Currently Cringing You Don't Need a Boyfriend, You Need Electrolytes
In this episode of Currently Cringing, Anisha covers the full spectrum of modern female existence and refuses to apologize for any of it. We begin with a wellness confession: for the past year she has been drinking a homemade electrolyte potion of water, baking soda, lemon, and mineral salt, and it genuinely helps. If you drink water all day and still feel like a dehydrated ghost, this one is for you. Because sometimes the issue is not quantity, it is whether the water actually stays.

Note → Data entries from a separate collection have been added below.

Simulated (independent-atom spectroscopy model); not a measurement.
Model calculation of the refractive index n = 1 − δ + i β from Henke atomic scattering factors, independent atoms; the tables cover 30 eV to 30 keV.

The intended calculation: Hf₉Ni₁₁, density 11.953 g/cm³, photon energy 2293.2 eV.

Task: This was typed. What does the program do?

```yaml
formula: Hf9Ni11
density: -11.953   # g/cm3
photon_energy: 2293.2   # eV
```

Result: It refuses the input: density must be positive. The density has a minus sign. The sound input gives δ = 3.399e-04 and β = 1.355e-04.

From there we get to the thesis of the episode: women are not emotionally unstable, they are mineral deficient. Crying over men who use “seen” as punctuation, late night spirals, wanting to text your ex, that may not be heartbreak. That may be low sodium. That may be potassium in the basement. Before you send the paragraph text, ask yourself if you simply need electrolytes. Sometimes “I miss him” is really “I haven’t had water since Pilates.” Hot girls are salting their water and moving on.
Then Anisha watched American Love Story and entered what she calls a full elegant depression. Not because the show was bad, but because no one can replicate John F. Kennedy Jr. and Carolyn Bessette-Kennedy. We discuss why that couple represented something unrepeatable: old money meets downtown cool meets tragic literature. We also mourn the fashion era they lived in, when chic anonymity, slip dresses, real editors, and women looking expensive without ring lights still existed. The American fashion industry now runs on affiliate links and synthetic fiber. It once ran on aspiration. We also get into the broader Kennedy tragedy, conspiracy theories, and why people chase alternate endings when the real one is too brutal.
Then Nutella announced a peanut flavor and Anisha has questions. Specifically: no one asked for this. Nutella’s entire identity is hazelnut glamour and European breakfast fantasy. Peanut flavor turns it into something that wears cargo shorts. Yet she will absolutely be purchasing. This is the modern consumer experience: judge the launch at noon, add to cart by three.
We also discuss the ongoing lie that iPhone cameras are somehow thriving in outer space when the same device overheats in Florida, dies in cold weather, and freezes if you open Maps and Spotify at the same time. Crystal clear IMAX footage in zero gravity, but cannot load a restaurant menu in a parking garage? No. We will not be gaslit. Face ID only works when you look ugly and that is already enough to process.
Finally, Anisha got a Black Diva hair straightening treatment. The compliments are insane, the results are transformative, and her hair is currently orange. If your hair is dark and you strip color, science will find you. Tomorrow is wash day, then recolor, then reentry into society looking coherent. Because this is what being a woman is: a twenty step infrastructure project just to appear casually fine, while men wake up, put on one tragic sneaker, and begin. We are not taking too long. We are restoring a historic property. Plus a salon observation involving a Chanel bag, a dental mystery, and what may actually be confidence.